Anne Sexton, who died forty-two years ago today, did her best to respond to the legions of fans who wrote to her. The letter below, from August 1965, finds her dispensing unvarnished advice to an aspiring poet from Amherst. Read more of her correspondence in Anne Sexton: A Self-Portrait in Letters.
Your letter was very interesting, hard to define, making it hard on me somehow to set limits for you, advise or help in any real way. First of all let me tell you that I find your poems fascinating, terribly uneven … precious perhaps, flashes of brilliance … but the terrible lack of control, a bad use of rhyme and faults that I feel sure you will learn not to make in time. I am not a prophet but I think you will make it if you learn to revise, if you take your time, if you work your guts out on one poem for four months instead of just letting the miracle (as you must feel it) flow from the pen and then just leave it with the excuse that you are undisciplined.

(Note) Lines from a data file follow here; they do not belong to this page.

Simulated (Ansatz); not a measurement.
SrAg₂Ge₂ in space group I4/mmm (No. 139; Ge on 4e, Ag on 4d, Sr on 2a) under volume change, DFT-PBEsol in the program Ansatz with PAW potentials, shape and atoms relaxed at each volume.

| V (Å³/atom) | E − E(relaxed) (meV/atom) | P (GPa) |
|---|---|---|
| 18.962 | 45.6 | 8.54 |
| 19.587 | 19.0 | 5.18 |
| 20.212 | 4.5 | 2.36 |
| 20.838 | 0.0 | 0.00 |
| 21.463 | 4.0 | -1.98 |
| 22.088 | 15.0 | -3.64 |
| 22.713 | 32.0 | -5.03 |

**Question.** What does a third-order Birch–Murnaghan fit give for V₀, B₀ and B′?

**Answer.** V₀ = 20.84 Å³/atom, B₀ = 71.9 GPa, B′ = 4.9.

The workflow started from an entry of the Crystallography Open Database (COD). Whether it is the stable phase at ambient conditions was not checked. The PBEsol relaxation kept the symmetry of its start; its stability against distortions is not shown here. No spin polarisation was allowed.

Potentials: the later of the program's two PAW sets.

Hell! I’m undisciplined too, in everything but my work … Everyone in the world seems to be writing poems … but only a few climb into the sky. What you sent shows you COULD climb there if you pounded it into your head that you must work and rework these uncut diamonds of yours.
If this is impossible for you my guess is that you will never really make it …
As for madness … hell! Most poets are mad. It doesn’t qualify us for anything. Madness is a waste of time. It creates nothing. Even though I’m often crazy, and I am and I know it, still I fight it because I know how sterile, how futile, how bleak … nothing grows from it and you, meanwhile, only grow into it like a snail.
Stop writing letters to the top poets in America. It is a terrible presumption on your part. I never in my life would have the gall (sp?) to write Randall Jarrell out of the blue that way and all my life I have wanted to do so. It’s out of line … it isn’t done. I mean they get dozens of fan letters a day that they have no time to respond to and I’m sure dozens of poems. Meanwhile, these poets (fans of whatever) should be contacting other young poets on their way—not those who have made it, who sit on a star and then have plenty of problems, usually no money, usually the fear their own writing is going down the sink hole … make contact with others such as you. They are just as lonely, just as ready, and will help you far more than the distant Big Name Poet … I’m not being rejecting, Jon, I’m being realistic.